Generation X: Tales for an Accelerated Culture

Words or phrases in italics below are from Douglas Coupland’s neologisms in his critically acclaimed novel, Generation X: Tales for an Accelerated Culture.

Douglas Coupland’s Generation X is a must-read for every mid-twenties to mid-thirties who are sick of his own veal-fattening pen, for every inconsolably lonely yuppie going through existential isolation, for those who are chronically depressed due to the lack of meaningful social interaction, for those with undirected angst against lifestyles fuelled by the incessant desire to collect items blinded by the flagrant consumerist society, for the young drifters who give out the puppy look at random strangers in the streets and convenience stores in the hopes of being rescued, for every ex-yuppie who will give up or had actually given up his high paying job in a high-rise building for a McJob, for the adults in a tangled web of emotional crises in an accelerated oftentimes troubled culture who would look at their childhood family picture only to have those but-we-were-once-so-innocent-then moments.

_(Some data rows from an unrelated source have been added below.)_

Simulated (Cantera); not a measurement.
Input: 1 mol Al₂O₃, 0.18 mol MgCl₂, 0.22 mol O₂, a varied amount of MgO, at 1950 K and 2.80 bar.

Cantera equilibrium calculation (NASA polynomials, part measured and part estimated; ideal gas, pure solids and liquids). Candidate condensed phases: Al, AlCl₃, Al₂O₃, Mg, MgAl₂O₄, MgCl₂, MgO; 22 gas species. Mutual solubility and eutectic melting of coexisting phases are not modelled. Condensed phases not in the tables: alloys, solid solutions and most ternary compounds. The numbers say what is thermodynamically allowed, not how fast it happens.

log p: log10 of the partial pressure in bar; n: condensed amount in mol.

Flashback to a couple of months ago, dejected over grad school uncertainty, I picked up this book which belonged to my roommate then and scanned the pages. I started reading the story about alcoholics in some group psychotherapy confessing the most messed up thing they ever did in their life while in the influence of booze. I downed the whole chapter feeding the lousy state I was in and not long after rejoiced at the realization that I wasn’t as thoroughly botched up as the characters in the story. Then I found myself laughing alone in my room immensely enjoying the chapters of the book very much entertained at how Andy and Dag sounded gay when they speak and suggesting that the talented author of the wonderful novel may be lovably, fabulously gay.

I was taken by the novel and could identify with the characters. Just to imagine alternate universes, I toyed with the idea of quitting my corporate job to get a McJob instead. I was resigned that while the characters in the story can just as easily afford to have their own apartment and car even with McJobs, it is impossible to attain the same level of material comfort in my generation with only a McJob.

I loved the chapter about the space man and the three sisters, the tragedy (or success) of the lone (and lost) heiress, Christmas at Andy’s home and of course the chapter about remembering earth clearly which inspired me to share my single best memory of earth that I’ll take away with me. While I don’t necessarily agree to all points expressed in the novel (whenever I found myself being overly analytical instead of just enjoying the ride), I liked the neologisms and originality and the subtle (or glaring) truth behind the statements.

Surprisingly, however satirical and sometimes depressing the stories were, the novel as a whole didn’t demoralize me any further. The absurdity of life in general in whatever age or stage you are somehow comforted me. It provided me with just the right distraction, if not blessed me with just the right kind of dysfunctional characters for company–as if in a group psychotherapy confession–effectively freeing me from the need for certainty and assurance in my mid-twenties which is just great and unexpected.

I recommend the novel to my friends who experienced the same kind of anxiety as the characters of the novel did and who are just as intelligent and emo as they come.